Category labels: BDSM in the media, BDSM safety, Masculinity, Politics of sex, Sexism, Vanilla life

I’ve never been extremely thorough about pursuing political current events, but I’m finding myself ever more personally withdrawn from American politics now that I’m living in Sydney and no longer living in America. However, I actually feel more knowledgeable about American politics now than I did when I lived in New York City, mostly because local people here won’t stop asking my opinions on things.

It’s funny to me, how much Australians are interested in the happenings in America. I suppose that makes sense, but as an American who (like the stereotype) never really realized how much of an influence America was to the rest of the world, it’s taking me a little by surprise.

Anyway, needless to say, I’ve been keeping up (a bit) with the Democratic national primary. It’s hard not to. The whole world was practically sitting on the edge of its seat wondering who will win. A black man or a white woman as candidates give rise to only two topics in the right’s conservative hypocrisy: racism and sexism.

This was such a heated race that I’ve even received regular emails from some people in my extended family about it. Their emails are extremely strongly-worded short essays with arguments as to why I should or shouldn’t vote for Obama or Clinton (though mostly only because of the candidates’ opinions on Israel, which I couldn’t really care much about anyway). I’m thinking of telling them to start a blog.

I really have no opinion one way or the other about the merits of either candidate—I’m simply not very well informed. That said, Debra Haffner linked this 5-minute video produced by the Women’s Media Center showcasing myriad clips of all the sexist remarks made about Hillary during her campaign. I rarely link videos in this blog, but this one is worth your time.

There’s a lot of sexist language harassing women in this video, since its goal is to showcase how the media is sexist against women. However, that’s just half the story. There’s at least an equal if not greater amount of sexist language in today’s media against men since, obviously, most public political discussion happens about and between men. Where’s the highlight reel of political pundits proclaiming that some candidate “doesn’t have the balls” to do something brave?

One reason I’m more than a little withdrawn from politics is because I know I’ll never be elected to public office. Even if I had the aspirations, I would simply never survive a smear campaign. I mean, look at this blog!

Indeed, back in the “good old days” when I used to stay at Paddles, the local NYC public BDSM club until 4 AM, that was even a joke. The lot of us, my friends and I, would stumble up the stairs in the dark and then burst out onto the street like mole-people, bleary eyed from a long night. We used to joke with another, “Well, I’m certainly not running for public office after tonight!” the implication being that we’ve done yet another thing that would get us booted immediately if the word got out.

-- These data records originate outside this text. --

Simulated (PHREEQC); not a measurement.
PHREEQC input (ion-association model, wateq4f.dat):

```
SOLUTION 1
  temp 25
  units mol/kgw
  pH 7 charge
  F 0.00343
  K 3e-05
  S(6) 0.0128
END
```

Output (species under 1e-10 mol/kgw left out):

While this threat is meaningless to me, since I don’t want to be in public office anyway, I have met more than a few people over the years for whom this is a real concern. They remain anonymous to this day precisely because they do, at some point, want to be in public office in order to make our government better, and most of them don’t even want to get into the areas of sexual rights. They’ll never have a blog like this, though, because having a blog like this—doing what I’m doing right now—means I’ll never win a race for public office.

But hey. I still get to vote. And of course, I will.